Later in the afternoon, there was a sudden outbreak of firing. A detachment of mountain troops, twenty-two strong, had penetrated the Sphakia gorge on the west side of the escarpment. A company of New Zealanders pinned them down while Charles Upham, although seriously weakened by dysentery, worked his way up with his platoon round the feature opposite, then annihilated the enemy below.
When night fell, stragglers tried to slip down in the dark past the armed pickets posted to prevent attempts to rush the boats. And when the formed bodies of men authorized to embark were marched down, the last part of the route was lined with the unsuccessful. 'Some begged and implored,' wrote Kippenberger, 'most simply watched stonily, so that we felt bitterly ashamed.' A few tried to force or infiltrate their way into a column but were pushed away with rough outrage. The Maori detachment had a rearguard armed with Thompson sub-machine guns and a Luger ready to shoot if necessary. A number of officers behaved little better, even if their tactics were more sophisticated. Myles Hildyard heard the unmistakable voice of a contemporary from Eton claiming to be an 'embarkation officer'
and demanding to be let through.
In contrast to the self-serving, some soldiers defied an order that stretcher cases must be left behind and went to great lengths to smuggle wounded comrades past the cordon.*
* On the first night, 28 May, HMAS
Napier
reported her 'haul' as 36 officers, 260 other ranks, 3 women, 1 Greek, 1
Chinaman, 10 distressed merchant seamen, 2 children and 1 dog.
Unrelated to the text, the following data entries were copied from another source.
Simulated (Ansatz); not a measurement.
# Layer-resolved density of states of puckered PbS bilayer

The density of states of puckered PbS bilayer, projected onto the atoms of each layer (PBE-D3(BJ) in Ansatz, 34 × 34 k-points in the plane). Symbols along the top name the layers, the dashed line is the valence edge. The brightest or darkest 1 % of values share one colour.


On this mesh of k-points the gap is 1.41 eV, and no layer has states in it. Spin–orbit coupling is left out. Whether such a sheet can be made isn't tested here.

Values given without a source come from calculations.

From the beach next to the little harbour of Sphakia, the queue for the landing craft stretched back a considerable way. Hopes and fears rose and fell as the thick shuffling line advanced or halted in the dark. Two of the destroyers had been forced to turn back, so fewer men could be taken off. One New Zealand officer described the welcome sound of 'Navy voices in cultured Dartmouth accents'
shouting in the darkness, 'Come on, come on! Get a move on!' But only 1,500 men were embarked that night.
After the chaos on land, everyone greeted the efficiency of the Navy with profound relief. Calm orders from naval officers instilled a forgotten confidence, and for many, the Army suddenly appeared amateur alongside. Exhausted and famished soldiers had great difficulty climbing the scrambling nets, so sailors lent over to grab their shirts to haul them up.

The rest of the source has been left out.